[MLton] MLton library project licensing

Sun Oct 8 12:11:10 PDT 2006

Quoting Stephen Weeks <sweeks at sweeks.com>:
[...]
> Great.  We never did settle on a place.  I think that it would be best
> to create a new toplevel project in the repository, parallel to the
> mlton project.  I proposed
> 
>   svn://mlton.org/mltonlib
> 
> Since there were no objections, I've gone ahead and created it, with
> the standard {branches,tags,trunk} subdirectories.

I have no objections regarding the place, but I think that the standard
repository layout is not ideal for a collection of libraries.  (Thanks
to SVN this shouldn't matter as we can reorganize the repository.)  Below
are some thoughts on flexible library development.

About requirements
------------------

If there is one thing that I've learned over the years about designing
libraries is that you can never get the interface just right the *first*
time.  You can only really begin to understand how good the interface of a
library is after you've seen a lot of code written by *others* that uses
your library.  Others often use and misuse your library in ways that you
simply couldn't imagine by yourself.  Others also often run into problems
that you didn't.

Some of the issues found by others indicate weaknesses in the library
interface and some in the library documentation.  Some issues may be best
solved within the library - perhaps by revising the library or
documentation.  Some issues may be best solved by writing an auxiliary
library.  All this really boils down to this: as a library author, you
want to be able to add value to your library by revising it by changing
the interface of the library in backwards incompatible ways.  Otherwise
your library will gradually lose value until it becomes obsolete and is
replaced by another library.

However, you just can't keep constantly changing the interface of your
library.  If you do, your users will quickly become annoyed by the need to
continuously upgrade their code.  You want to do be able to revise your
library *without imposing* a tight schedule upon the users of your library
to upgrade to the revised interface.

Library users would generally like to be able to use entirely new
libraries as they become available.  However, at the same, they also want
to decide *when* to upgrade their code to use a new revision of a
library.  The schedules of library users and authors aren't likely to be
neatly synchronized.  Thus, if you are distributing a collection of
libraries, you shouldn't tie the launch of a new library to the revision
of another library.  That would impose an upgrade burden upon the users of
the revised library should they want to use the newly added library.
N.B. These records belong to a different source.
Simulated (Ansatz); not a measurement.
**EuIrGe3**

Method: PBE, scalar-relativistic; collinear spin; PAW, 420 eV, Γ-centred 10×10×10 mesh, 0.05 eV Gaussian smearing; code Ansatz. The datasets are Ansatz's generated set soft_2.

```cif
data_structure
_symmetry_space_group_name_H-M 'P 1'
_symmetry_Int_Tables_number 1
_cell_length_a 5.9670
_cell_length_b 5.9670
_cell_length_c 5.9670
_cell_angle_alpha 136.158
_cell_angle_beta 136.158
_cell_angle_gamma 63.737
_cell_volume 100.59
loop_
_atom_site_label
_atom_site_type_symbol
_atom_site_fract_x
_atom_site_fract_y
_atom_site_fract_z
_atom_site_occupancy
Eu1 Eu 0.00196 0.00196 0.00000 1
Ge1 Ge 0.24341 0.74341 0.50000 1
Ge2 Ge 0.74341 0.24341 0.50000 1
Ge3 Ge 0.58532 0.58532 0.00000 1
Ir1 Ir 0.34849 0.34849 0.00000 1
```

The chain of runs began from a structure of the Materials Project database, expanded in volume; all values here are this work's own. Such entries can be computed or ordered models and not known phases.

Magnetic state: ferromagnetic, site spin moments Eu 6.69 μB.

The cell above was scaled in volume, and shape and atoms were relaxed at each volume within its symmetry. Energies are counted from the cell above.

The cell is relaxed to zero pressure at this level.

In summary, the two most important requirements for a library architecture
are that library authors need to be able to revise their libraries, but at
the same time, library users need to be able to decide when to upgrade
their code to use the revised library.  If something in the library
architecture conflicts with this, such as tying the release of new
libraries to the revision of old libraries, then there will be pain.

Per repository branching
------------------------

Probably the most common approach to version control is to do repository
wide branching.  Under SVN, the repository would be organized using the
"standard layout" and the trunk would look roughly like this:

  trunk/
    a/ ... lib a files ...
    b/ ... lib b files ...

The treatment of the trunk varies from approach to approach.  In one
approach the trunk is treated as a sort of "stable" branch that could, in
principle, be released at any point.  New features are developed in
"feature branches" before being integrated into the trunk.  In another
approach, new features are developed in the trunk and a "release branch"
is created for each release effectively selecting the set of new features
to be stabilized for the release.  At any rate, the branches duplicate the
structure of the trunk

  branches/
    b1/a/ ... lib a files ...
       b/ ... lib b files ...
    b2/a/ ... lib a files ...
       b/ ... lib b files ...
    ... more branches ...

and some merging is performed between branches.  In particular, changes
(either new features or bug fixes) are usually merged from branches to the
trunk.

As suggested above, a repository rarely contains just one library.  A big
library usually consists of many smaller libraries.  In a collaborative
library project each library has its own set of maintainers with their own
schedules.  Libraries are often developed in parallel.  This kind of
development is poorly supported by repository wide branching.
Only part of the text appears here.